Walt Crowley's memorial service at the Museum of History and Industry (MOHAI) on Tuesday, Oct. 2, was an event. Hundreds of people showed up and it was standing room only. If you missed it, the Seattle Channel was there.
A lengthy bio in the program outlined his many accomplishments as a historian, author, journalist, and activist, and there was a slide-show photo album of him hob-nobbing with people from William F. Buckley to William S. Burroughs. But more than accomplishments and connections, what really came through loud and clear was that here was a man with a zest for life who lived it fully and eccentrically as himself. He was a proud "citizen of Seattle," a phrase he wanted on his memorial plaque. He lived life as only Walt Crowley could have lived it.
The service was a fitting memorial because such a collection of people would gather for no one else. There were politicians, historians, media figures, fans, writers, Blue Moon boozing buddies, and living legends. I saw only a fraction of the attendees, but a few familiar names and faces included Dan Evans, Mike Lowry, Ralph Munro, John Carlson, Jean Godden, Peter Steinbrueck, Sally Clark, David Goldstein, Tim Egan, Eric Liu, Barry Mitzman, Steve Scher, Ken Vincent, Paul Dorpat, Cathy Allen, Bob Gogerty, Jay Rockey. It was a bipartisan, multigenerational, countercultural, and establishment collection of people who have shaped, and continue to shape, this city and state. Just the kind of party Crowley liked to throw.
Speakers included MOHAI executive director Leonard Garfield, master of ceremonies and eulogist Hubert Locke, Walt's wife, Marie McCaffrey, friend and philosophy professor Glenn Hughes, former Seattle Mayor Norm Rice, historian Alan Stein, civic activist Henry Aronson, and HistoryLink board member Dr. Dorothy Mann. His mother, Violet, shared the stage as well. Color was added by the ushers who were members of the Doc Maynard outpost of E. Clampus Vitus, a fraternal organization born during the gold-rush years. Clad in red and black with top hats and button-covered vests, they looked like an army of Morris Dancers and Deadheads. They enjoy historic preservation and love to drink, so Crowley was a member.

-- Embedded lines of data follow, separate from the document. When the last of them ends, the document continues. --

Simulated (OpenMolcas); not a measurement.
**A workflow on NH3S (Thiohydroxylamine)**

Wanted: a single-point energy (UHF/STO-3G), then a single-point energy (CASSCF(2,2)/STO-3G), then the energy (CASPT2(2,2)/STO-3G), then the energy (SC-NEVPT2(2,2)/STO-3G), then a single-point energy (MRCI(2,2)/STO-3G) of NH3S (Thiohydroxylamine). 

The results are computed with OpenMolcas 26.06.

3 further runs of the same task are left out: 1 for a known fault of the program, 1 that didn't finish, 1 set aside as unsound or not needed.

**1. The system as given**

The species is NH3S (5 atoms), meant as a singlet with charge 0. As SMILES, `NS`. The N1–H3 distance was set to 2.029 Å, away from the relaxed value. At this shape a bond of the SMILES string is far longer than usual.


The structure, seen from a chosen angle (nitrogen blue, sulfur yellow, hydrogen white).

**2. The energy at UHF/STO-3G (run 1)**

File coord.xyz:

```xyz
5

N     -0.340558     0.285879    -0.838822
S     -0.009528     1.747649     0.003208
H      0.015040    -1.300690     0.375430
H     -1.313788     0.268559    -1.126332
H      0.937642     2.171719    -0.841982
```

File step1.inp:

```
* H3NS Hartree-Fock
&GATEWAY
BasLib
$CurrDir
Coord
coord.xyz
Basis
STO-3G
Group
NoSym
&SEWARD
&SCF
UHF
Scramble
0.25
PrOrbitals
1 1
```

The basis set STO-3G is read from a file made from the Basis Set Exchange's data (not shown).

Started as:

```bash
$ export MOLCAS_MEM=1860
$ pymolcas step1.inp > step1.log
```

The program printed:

The thing Crowley brought to the civic table was his active use of history in political discussion. The past wasn't dead for him – it provided the fodder for argument, as exemplified by a guest column published posthumously in last Sunday's Seattle Times. Walt argued in support of the transportation ballot measure in November. He may have been speaking from beyond the grave, but he wasn't rattling old bones. He was telling us to seize the past and engage it as a living thing – as something vital to our being.
This was captured in a Crowley quote on the cover of the memorial service program:
So what use does history serve? Ultimately, just one: It helps us to be more human. Subtract all analytic or pragmatic applications, and you are left with the story – the essential narrative defining our place in time and in the stream of our culture.
For a couple of hours, that stream and narrative wound through the gathering to remember Walt Crowley and carried us all some place new.